Hand-knotted Heriz rugs are a type of Persian rug that originate in Heriz and the surrounding villages and nomadic areas of East Azerbaijan Province in Iran (formerly known as Persia). Although the present-day geographic and political area differs from the neighbouring Republic of Azerbaijan, historically the style and patterns of Heriz rugs overlap present-day boundaries.
Antique, finely woven Heriz rugs are usually called Serapi rugs in the United States. The reason for interchangeable terminology is due to the proximity of Heriz with Sarab city where Serapi rugs were woven. Both are located in Sarab county separated by some fifty miles. Metropolitan Sarab was larger and wealthier than Heris which may account for the high quality of Serapi rugs which are similar in design to Heriz rugs but with less obvious color contrasts and a finer weave. Experts say both types of rugs were often woven in the same workshops.
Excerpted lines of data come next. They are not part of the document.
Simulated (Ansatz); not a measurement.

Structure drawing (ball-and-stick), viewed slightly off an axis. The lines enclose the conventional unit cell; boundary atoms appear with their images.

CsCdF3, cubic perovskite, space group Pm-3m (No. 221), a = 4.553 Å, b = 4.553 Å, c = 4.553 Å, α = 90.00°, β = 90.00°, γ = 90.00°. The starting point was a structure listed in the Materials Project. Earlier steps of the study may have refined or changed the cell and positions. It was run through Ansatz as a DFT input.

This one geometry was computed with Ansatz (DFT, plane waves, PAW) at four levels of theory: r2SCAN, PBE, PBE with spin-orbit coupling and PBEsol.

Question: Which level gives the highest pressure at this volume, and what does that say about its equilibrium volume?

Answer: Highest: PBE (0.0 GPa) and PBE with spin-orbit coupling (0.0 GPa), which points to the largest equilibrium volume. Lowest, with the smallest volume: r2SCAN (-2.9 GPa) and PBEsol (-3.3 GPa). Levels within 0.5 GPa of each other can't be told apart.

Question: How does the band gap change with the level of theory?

By the late 19th century Heriz rugs were woven for export to the West. Traders often grouped all rugs from the region as Heriz including Gorevan (geometric weaves with longer pile and squared central medallions) and Bakshaish (abstracted and geometric adaptations of tribal and Persian motifs). Although Heriz is only sixty miles from the renowned carpet city of Tabriz, the rugs made in Heriz differ in design and technique from Tabriz rugs.
Heriz rug patterns are angular, stylized florals with an overall geometric tribal look, sometimes with motifs borrowed from neighbouring Caucasus weavers. Colors are clear and usually bold. The desirable, high quality wool used to weave Heriz rugs has been historically attributed to the water the sheep drank. The region's water sources were steeped in copper deposits, a trace element essential to create the conditions for sheep to produce good wool.